Sergott seems to think that there is something wrong with
being obsessed by our sins and the religious requirements that promote this
obsession. He would be correct if this obsession failed to lead us to grace -
our Savior's forgiveness and restoration, which causes us to love and cherish
Him. This ordeal is the necessary process of our Lord humbling in order to then
lift us up.
Although Christianity is fundamentally about a relationship
with our Savior, it is also a religion with teachings, doctrines, and even
commands. Jesus taught that love is about keeping His commands:
- Jesus answered him, "If anyone loves me, he will keep my word, and my Father will love him, and we will come to him and make our home with him. Whoever does not love me does not keep my words. And the word that you hear is not mine but the Father's who sent me.” (John 14:23-24)
Even loving others is a matter of keeping His commands:
- By this we know that we love the children of God, when we love God and obey his commandments. For this is the love of God, that we keep his commandments. And his commandments are not burdensome. (1 John 5:2-3)

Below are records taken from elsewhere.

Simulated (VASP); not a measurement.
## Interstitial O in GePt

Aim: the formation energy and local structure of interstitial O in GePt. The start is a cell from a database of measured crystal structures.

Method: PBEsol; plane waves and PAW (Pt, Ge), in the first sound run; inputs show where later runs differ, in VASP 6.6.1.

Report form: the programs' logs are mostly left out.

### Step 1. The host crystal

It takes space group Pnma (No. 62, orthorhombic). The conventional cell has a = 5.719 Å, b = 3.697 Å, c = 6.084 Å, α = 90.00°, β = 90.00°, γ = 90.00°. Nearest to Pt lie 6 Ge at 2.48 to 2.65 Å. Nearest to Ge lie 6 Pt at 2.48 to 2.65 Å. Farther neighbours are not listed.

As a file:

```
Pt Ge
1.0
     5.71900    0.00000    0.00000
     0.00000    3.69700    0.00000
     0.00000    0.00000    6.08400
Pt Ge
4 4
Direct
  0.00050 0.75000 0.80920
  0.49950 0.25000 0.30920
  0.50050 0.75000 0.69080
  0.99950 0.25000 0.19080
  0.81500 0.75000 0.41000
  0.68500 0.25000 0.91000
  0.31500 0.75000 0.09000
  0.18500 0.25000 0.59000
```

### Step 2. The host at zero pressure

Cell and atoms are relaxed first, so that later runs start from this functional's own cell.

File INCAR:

However, for Sergott, command-keeping is religion and not
relationship:
- It was never in the vision of Jesus for the Church to become religion. As soon as it did, after Constantine blessed it and declared it the official religion of the Empire of Rome, the Church became distracted and lost. Jesus was no longer the center. Maintaining power and authority in the world became the focus. Thus, a religion was born, and the true mission of setting the captives free and making disciples was lost.
However, Jesus sent His Apostles out with a religion:
“Go therefore and make disciples of all nations, baptizing
them in the name of the Father and of the Son and of the Holy Spirit, teaching
them to observe all that I have commanded you. And behold, I am with you
always, to the end of the age." (Matthew 28:19-20)
Although institutions are liable to corruption, they are not
evil in themselves, as Sergott contends:
- Institutionalization means death. The earth-shattering power of the dynamic, transformative, prophetic, and revolutionary voice of the People of God gave way to the political and empirical machinations of the systemic evil of Institution. Beginning with the establishment of Christianity as Religion, doctrine needed to be invented, established as absolute truth, and staunchly defended.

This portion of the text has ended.